Is your brokerage technology stable? UK government looks at high penalties for institutional IT failures

The British government is now looking at fining financial markets firms and banks for unreliable IT systems. We have had the execution and reporting overhauls, now here comes the system reliability scrutiny hence brokers need to check that their solution is up to the job

During the past few years, some of the most well recognized financial markets regulatory authorities in important regions for the FX industry have turned their attention purely to the OTC derivatives product range that most retail FX brokerages offer.

There has been some infrastructure related bureaucracy, largely centered around the MiFID II directive in Europe which was set out in order to provide a standardized system by which brokerages, exchanges and market makers have to record trade information, report trades to competent authorities and perhaps most importantly, demonstrate how execution was handled for each completed trade.

What has not been looked at so far is the extent of the quality and reliability of the technology solutions used by brokerages, as the focus has been purely on product revision – for example leverage restrictions on CFDs, or how certain types of retail trading are advertised and marketed – and on trade reporting and transparency.

Now, however, despite its gray suited lack of understanding of the architecture of financial systems, Britain’s Financial Conduct Authority (FCA) is considering taking a very harsh stance on system errors or technology failures that have a potential or proven effect on customers.

Unlike the Australian regulator ASIC, or the NFA in North America, the FCA is relatively hands-off, and doesn’t have powers to prosecute companies for transgressions, instead being purely an organization that determines and maintains the criteria that companies need to keep to, and if something goes wrong there is the Ombudsman or civil court.

As a result, ASIC and NFA are far more technologically aware and have a very detailed understanding of the topography of the retail and institutional FX, CFD and listed derivatives sectors, and have electronic systems for monitoring and reporting that are a direct read-across from brokerage systems.

In the UK, things are somewhat different. Despite London being the absolute world superpower in terms of financial markets and the development and maintenance of technology that goes with it, the regulator, apart from allowing developers to have a free environment to develop new systems which it calls the “Regulatory Sandbox”, is a relative Luddite.

It only takes a brief look at the incredible level of development that the UK has undergone over the past 20 years in terms of financial technology infrastructure. It leads the world by a very long way, and the systems support the largest financial institutions in the world, who in turn have their own massively IT intensive establishments that rely on in house and external partners.

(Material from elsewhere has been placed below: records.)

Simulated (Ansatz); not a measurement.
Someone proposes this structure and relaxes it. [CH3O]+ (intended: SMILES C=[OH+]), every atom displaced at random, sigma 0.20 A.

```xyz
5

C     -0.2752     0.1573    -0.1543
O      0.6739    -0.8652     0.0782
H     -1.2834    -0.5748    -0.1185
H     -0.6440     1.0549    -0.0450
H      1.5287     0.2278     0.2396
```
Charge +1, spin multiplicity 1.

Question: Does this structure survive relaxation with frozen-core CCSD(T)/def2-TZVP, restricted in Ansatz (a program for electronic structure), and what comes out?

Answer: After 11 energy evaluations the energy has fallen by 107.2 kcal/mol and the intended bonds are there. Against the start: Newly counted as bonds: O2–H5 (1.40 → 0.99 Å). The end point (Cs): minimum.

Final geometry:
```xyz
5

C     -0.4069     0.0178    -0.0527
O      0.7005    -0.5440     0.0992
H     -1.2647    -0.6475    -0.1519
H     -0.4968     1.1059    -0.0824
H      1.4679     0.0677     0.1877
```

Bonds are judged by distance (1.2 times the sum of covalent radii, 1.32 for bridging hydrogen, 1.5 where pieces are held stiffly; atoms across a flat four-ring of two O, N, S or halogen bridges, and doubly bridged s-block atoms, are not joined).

The hosting and colocation industry is huge in England, with Equinix’s LD4 venue in Slough being the world’s reference point in terms of the handling of trade data for the entire global financial markets ecosystem, and data is distributed via many channels including approximately 8,000 miles of fiber optic cables which emerge from the seas around the UK at locations such as Crooklets Beach and Sennen Cove in Cornwall, and Highbridge in Somerset.

These cables carry data not only across the UK but to its continental neighbors, and whilst the European Central Bank is correct in suggesting that the majority of Europe’s critical infrastructure for trading FX, as well as shares and derivatives, is clustered in a 30-mile radius around the City of London, and that regardless of the UK’s future, some of the industry’s biggest data center operators, which host banks and high-frequency traders’ IT equipment, have announced capacity increases this year to cope with rising demand from investors in both Asia and the US, the real reason is not just infrastructural, it is really around why that level of infrastructure exists only in Britain and not elsewhere in Europe.

Britain’s interbank sector is responsible for 49% of all global FX order flow at Tier 1 level, and consists of British and international banks based in London, marking out London as a true free market, with no controls on which banks and non-bank entities (Thomson Reuters, Currenex, Hotspot all have centers in London) operate there, yet that is the de facto center for electronic trading and always will be.

Given this level of dominance, the British government is now beginning to catch up and bear down on firms whose IT infrastructure creates havoc for clients.

As is perhaps to be expected, the FCA did not take this stance at all, however a report released just a few hours ago by the UK Parliament’s Treasury Select Committee (TSC) has stated that bigger levies on the financial sector could be used to ensure that the FCA has the resources to tackle the issue after it branded institutional IT failures as “unacceptable.”

Perhaps one of the triggers that caused the government to react in this way is the TSB Bank system failure which blocked several thousand retail customers from accessing their accounts and cost the bank over £330 million to rectify.

However, if the FCA is going to get involved in this, it could well mean that brokerages based in the UK would be under the microscope in terms of how their infrastructure can be kept as unitary and as reliable as possible.

This is likely to be much easier to manage for companies such as CMC Markets, which has invested tremendously in its own Next Generation trading platform, its own servers and in house infrastructure, however for those using third party platforms,  a significant level of deliverables would likely be required in the maintenance contract to ensure that there is recourse if a CRM, platform, hosting or execution failure occurred and the regulators came knocking.

Steve Baker, the Treasury Committee’s lead member for the inquiry, stated: “The number of IT failures that have occurred in the financial services sector, including TSB, Visa and Barclays, and the harm caused to consumers is unacceptable.”

“The regulators must take action to improve the operational resilience of financial services sector firms.” he said.

“They should increase the financial sector levies if greater resources are required, ensure individuals and firms are held to account for their role in IT failures, and ensure that firms resolve customer complaints and award compensation quickly.”

“Regulators must have teeth and be seen to have teeth,” the Treasury Select Committee said.

Financial services trade body UK Finance stated “The industry conducts sector-wide exercises with regulators to ensure it is prepared to respond effectively to any major disruptions or events as part of its continued commitment to maintaining the resilience of the financial system.”

So yes, it does appear that the reliability of the technological infrastructure itself, not just how trades are executed on a fully functioning system, will be part of the regulatory mandate soon, hence slippage, CRM outages, leaking of customer data (or worse!) and system issues that keep trades open and interfere with execution or margin are no longer something to blame ‘the markets’ for.